White House Still Thinks ‘Bees Are Good’

Photo: WOLFGANG KUMM/2011 AFP

When President Obama exclaimed, “Bees are good!” while the insects sent small children screaming in fear around the White House lawn during this year’s Easter Egg Roll, he wasn’t only trying to get kids to be quiet so he could read Where the Wild Things Are. 

No, he was apparently also making a policy statement! Today, the White House announced the National Strategy to Promote the Health of Honey Bees and Other Pollinators, which happens to be bureaucratese for “Bees Are Good.”

As the Department of Agriculture reminded the U.S. this week, honeybees have been dying in large numbers the past few years; scientists credit the mass deaths to parasites, pesticides, and a loss of plant diversity due to fields that only grow one type of crop — which doesn’t give the bees a very varied diet. 

Since honeybees play a large role in giving Americans healthy food, and their future absence could cause food prices to skyrocket, the White House would like to keep them alive by restoring 7 million acres for pollinator habitats. It is also researching pesticides to determine how safe they are — and if they can be improved. 

“Honey bee pollination alone adds more than $15 billion in value to agricultural crops each year,” Dr. John Holdren, director of the White House Office of Science and Technology Policy, wrote in a White House blog post today, explaining another reason the White House might be interested in saving the bees. The White House is also interested in protecting the monarch butterfly, which has not done so well in recent years, and other pollinators like birds and bats.  

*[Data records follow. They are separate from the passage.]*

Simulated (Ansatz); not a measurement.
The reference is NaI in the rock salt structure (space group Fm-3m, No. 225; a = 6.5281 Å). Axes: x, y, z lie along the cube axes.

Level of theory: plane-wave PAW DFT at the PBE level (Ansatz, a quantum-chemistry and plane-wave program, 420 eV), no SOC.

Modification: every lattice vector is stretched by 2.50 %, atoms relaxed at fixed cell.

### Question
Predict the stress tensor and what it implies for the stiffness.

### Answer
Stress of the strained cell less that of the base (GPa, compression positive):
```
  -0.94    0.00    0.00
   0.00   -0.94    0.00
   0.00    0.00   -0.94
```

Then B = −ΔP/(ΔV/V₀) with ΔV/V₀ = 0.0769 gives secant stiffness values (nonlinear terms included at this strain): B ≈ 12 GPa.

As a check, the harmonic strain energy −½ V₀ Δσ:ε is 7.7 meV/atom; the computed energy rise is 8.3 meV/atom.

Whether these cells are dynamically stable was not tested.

It might not be possible for the White House to do everything in its new plan — the president is asking Congress to appropriate an additional $34 million to honeybee research and protection, the type of ask that hasn’t fared too well during the Obama presidency.

Obama has also seemed pretty determined about saving the bees for a while, as the Washington Post reported this morning. When a honeybee-pin-wearing National Medal of Science winner thanked him for his focus on bees, the president replied“I do care about bees — and we’re going to fix them!”